President Barack Obama attended the American Veterans Disabled for Life Memorial dedication ceremony on Sunday, October 5th, where a new memorial honoring those severely injured was dedicated to those serving our great nation.
The president marked the opening of the Memorial for American Veterans Disabled for Life and said that it would commemorate two centuries of American perseverance and character. Those veterans who were disabled during conflicts throughout the nation’s conflicts had stepped forward to serve and left loved ones behind, only to return home forever changed by war.
President Obama addressed the 3,100 people who were attending the event:
“America, if you want to know what real strength is, if you want to see the character of our country, a country that never quits, look at these men and women.”
The Memorial of granite and glass is located near the U.S. Capitol and was unveiled as the United States attempts to disengage from the over 10 years of war in Iraq and Afghanistan, where more than 50,000 American military personnel has been injured. While the Islamic State has continuously threatened the United States in recent months, the nation now turns to President Obama in hopes that another military intervention will not be decided upon (as the president has promised on several occasions).
The painful truth (as president Obama describes it) is that the nation hasn’t always fulfilled its duties to those serving it. The Memorial is therefore a reminder of the country’s debt to its veterans and those actively serving.

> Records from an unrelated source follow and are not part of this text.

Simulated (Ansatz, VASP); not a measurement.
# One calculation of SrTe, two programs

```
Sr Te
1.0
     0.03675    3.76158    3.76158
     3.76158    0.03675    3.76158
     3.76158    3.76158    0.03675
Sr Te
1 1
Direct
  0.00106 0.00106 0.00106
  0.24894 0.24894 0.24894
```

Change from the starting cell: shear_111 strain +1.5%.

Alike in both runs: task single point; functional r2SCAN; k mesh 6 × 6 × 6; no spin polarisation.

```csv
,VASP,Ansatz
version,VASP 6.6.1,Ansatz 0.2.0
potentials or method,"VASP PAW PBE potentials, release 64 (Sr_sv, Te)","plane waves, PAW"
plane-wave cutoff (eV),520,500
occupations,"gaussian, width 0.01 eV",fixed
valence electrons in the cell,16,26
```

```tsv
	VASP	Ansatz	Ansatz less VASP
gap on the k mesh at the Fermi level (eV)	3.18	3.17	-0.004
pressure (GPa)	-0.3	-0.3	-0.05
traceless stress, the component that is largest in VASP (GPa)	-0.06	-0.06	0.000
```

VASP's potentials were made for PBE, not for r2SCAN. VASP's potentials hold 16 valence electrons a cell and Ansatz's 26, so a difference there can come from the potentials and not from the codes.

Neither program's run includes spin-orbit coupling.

“This memorial is a challenge to all of us, a reminder of the obligations this country is under. If we are to truly honor these veterans we must heed the voices that speak to us here. Let’s never rush into war, because it is America’s sons and daughters who bear the scars of war for the rest of their lives. Let us only send them into harm’s way when it’s absolutely necessary.”
the president said.
The philanthropist Lois Pope helped organize the memorial, in collaboration with Jesse Brown, former Veterans Affairs secretary and Art Wilson, former CEO of the Disabled American Veterans Organization. Work began on the memorial in the late 90’s. More than $80 million were raised for its construction.
A star-shaped fountain and ceremonial flame are among the monument features, which are also surrounded by a grove of trees. The monument lies behind the U.S. Botanic Garden, right next to the Rayburn House Office Building.